To be fair: this act is not at all gender-specific or connected to simply the straight archetypes; Women act negatively in a bid for territorial claim for their friends, too. Gay men and women can attest to jealous friends ruining a relationship; however, it’s a problem among straight men because only straight men are afraid to admit such intense yearning or vulnerability for another man, despite their clear and expressed sexual interests in the opposite sex.

Why? Because gay, that’s why.

As such: you cannot see and assuage the jealousy in a friend, or dedicate yourself to making room for the changes in your dynamics with them if you are unwilling to admit you have an intense dynamic to begin with.

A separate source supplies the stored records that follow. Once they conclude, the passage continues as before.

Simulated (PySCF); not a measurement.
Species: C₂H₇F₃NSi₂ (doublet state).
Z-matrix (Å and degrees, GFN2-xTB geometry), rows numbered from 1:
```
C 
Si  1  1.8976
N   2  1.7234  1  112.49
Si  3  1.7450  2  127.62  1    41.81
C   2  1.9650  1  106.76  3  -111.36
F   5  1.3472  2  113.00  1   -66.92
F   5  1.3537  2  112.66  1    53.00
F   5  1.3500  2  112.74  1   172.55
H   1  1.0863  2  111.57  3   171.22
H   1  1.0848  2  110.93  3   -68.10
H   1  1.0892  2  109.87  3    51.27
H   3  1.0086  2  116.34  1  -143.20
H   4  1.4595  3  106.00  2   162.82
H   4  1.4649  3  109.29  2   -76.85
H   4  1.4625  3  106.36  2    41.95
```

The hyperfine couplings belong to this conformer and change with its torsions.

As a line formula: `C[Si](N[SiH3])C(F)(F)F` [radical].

In a world of “no homo,” “pause” and the hot take memes on “spicy” male behavior found at the root of … I don’t know, any sub-niche of Black Twitter: men are incapable of calling attention to any level of expression or intense affection for one another. The idea that a platonic relationship is cherished is not explored, and the feelings you may have for another man — though not sexual or romantic — are hidden by a socially cultivated aversion to female energy and thus, homosexuality.

We can look at our celebrity news for this: Drake and Odell Beckham Jr. have an intense relationship and support for one another that they are not afraid to share. OBJ was one of the first doing the IN MY FEELINGS Challenge — he ain't need any hype, he just felt it in his spirit because: DRAKE! And even I found myself making the same joke: that OBJ is just waiting for Drake to act right and leave those side hoes for their eternal love.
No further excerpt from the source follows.